Читаем Doctor Wood. Modern Wizard of the Laboratory: The Story of an American Small Boy Who Became the Most Daring and Original Experimental Physicist of Our Day-but Never Grew Up полностью

He took the thinnest salt plate they had and ground it against a sheet of ground glass, slightly moistened with water, until it was about half a millimeter thick. This was all that was required, but the thinner the better, so Wood thought he’d see if he could go further. Attaching the plate to a match stick with sealing wax, he dipped it into a glass of warm water and dried it quickly with absorbent cotton. It was slightly thinner, and the “ground” surface had become polished and transparent. He dipped it in the water and looked at it again (as did the Hatter at the mad tea party). It was still thinner. One more dip proved to be the limit, as the plate showed evidences of going to pieces at one corner.

Rubens breezed into the room, having finished his lecture. “Well”, he said, “and can you make us the salt plate?” “Yes”, said Wood. “It’s finished”.

“And how thick is it?”

“One tenth of a millimeter”, said Wood, who had just finished measuring it.

Early in December the Woods were invited to attend the festivities in Stockholm in connection with the awarding of the Nobel prizes, and Wood was invited to deliver a lecture there on his recent researches in optics.
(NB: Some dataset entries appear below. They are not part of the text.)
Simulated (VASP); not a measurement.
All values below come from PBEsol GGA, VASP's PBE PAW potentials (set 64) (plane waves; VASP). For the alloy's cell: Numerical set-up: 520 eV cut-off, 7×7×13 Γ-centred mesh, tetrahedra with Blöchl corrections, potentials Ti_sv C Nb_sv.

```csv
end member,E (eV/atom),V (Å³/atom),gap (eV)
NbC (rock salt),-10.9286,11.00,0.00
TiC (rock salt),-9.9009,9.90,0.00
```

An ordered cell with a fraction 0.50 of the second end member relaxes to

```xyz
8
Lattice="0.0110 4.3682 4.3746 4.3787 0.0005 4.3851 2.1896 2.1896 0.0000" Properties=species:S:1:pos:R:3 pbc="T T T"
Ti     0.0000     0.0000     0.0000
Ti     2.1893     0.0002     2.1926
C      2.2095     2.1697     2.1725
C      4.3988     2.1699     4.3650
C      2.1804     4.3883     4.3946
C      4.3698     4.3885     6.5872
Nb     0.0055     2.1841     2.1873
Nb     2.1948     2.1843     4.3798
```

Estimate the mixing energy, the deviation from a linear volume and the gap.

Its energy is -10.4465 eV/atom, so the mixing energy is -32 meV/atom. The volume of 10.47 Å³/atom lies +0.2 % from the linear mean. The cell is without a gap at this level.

While carrying on the research with Rubens, he had also been investigating the optical properties of iodine. This had led to a capital discovery which was the small but solid foundation upon which he built later on one of his most important and elaborate series of discoveries, described in numerous papers under the general title of “Resonance Spectra of Iodine”, investigations that occupied him for several succeeding years and eventually, when theory caught up with experiment, were of considerable importance in unraveling the mystery of band spectra. The discovery came about in this way: having been struck, in some of his earlier work, by the similarity of the absorption spectra of sodium and iodine vapors and having prepared some glass bulbs containing iodine vapor for the purpose of studying its fluorescence and passing through one of the rooms in which a quartz mercury arc lamp of great intensity was burning, it occurred to him that possibly the iodine vapor might yield resonance spectra similar to those which he had observed and studied under such difficulties in the case of sodium. He borrowed a small hand spectroscope, set up a large lens, and formed an image of the arc on one of his bulbs. Splendid! A bright cone of fluorescent light inside of the bulb. Pointing the spectroscope at the bulb he observed a resonance spectrum far simpler and more clearly cut than any he had found with sodium, a series of bright lines, spaced with the precision of the graduations on a foot rule, extending from the green line of mercury up through the yellow-orange to the extreme red. This observation was made only a few days before his invitation to Stockholm, so he had a very young “baby” to show at his lecture.

What impressed Wood most on arrival in Stockholm was that it offered no facilities for taking a bath, although there were plenty of places where one could be given a bath. You were placed stark naked on an ironing board and scrubbed with excelsior, like a puppy, by a muscular Swedish woman. The Woods were entertained at dinner by the American Ambassador and his wife, who told Gertrude they had had a bathtub installed in their house, but found that the plumber had put the valves that controlled the hot and cold water flow on the other side of the room from the tub. When they protested that they would have to get out of the tub every time they wanted to change or adjust the temperature, they were told they “could ring for the maid”!

At the huge banquet which followed the handing out of the Nobel prizes, Gertrude was seated at the head table next to Emmanuel Nobel, a nephew of the inventor of dynamite who had founded the prizes. He told her he was just back from St. Petersburg and had brought with him an enormous earthen crock of the finest caviar, a gift from the Czar to the King. “All I could take back as a gift to the Czar”, he said, “would be a box of dynamite — and that, I’m afraid, wouldn’t be very acceptable

When the day came for his lecture, Wood performed a number of what Professor Lorentz, the famous Dutch physicist, had once designated “his beautiful and convincing experiments on the blackboard”, making pictures for his audience of everything he was talking about. It diverted them, he said, and kept them from going to sleep. They must have been well diverted, for the Woods continued to be showered with invitations.

A luncheon was given them by Professor Mittag-Loeffler at his beautiful country home. He was the Chairman of the Nobel Committee, was in Berlin in the autumn, and had extended the invitation to the Woods to come to Stockholm. He was proud of his library, said to be the finest collection of books on mathematics in the world. It was housed in a huge tower, ascended by a great spiral stairway.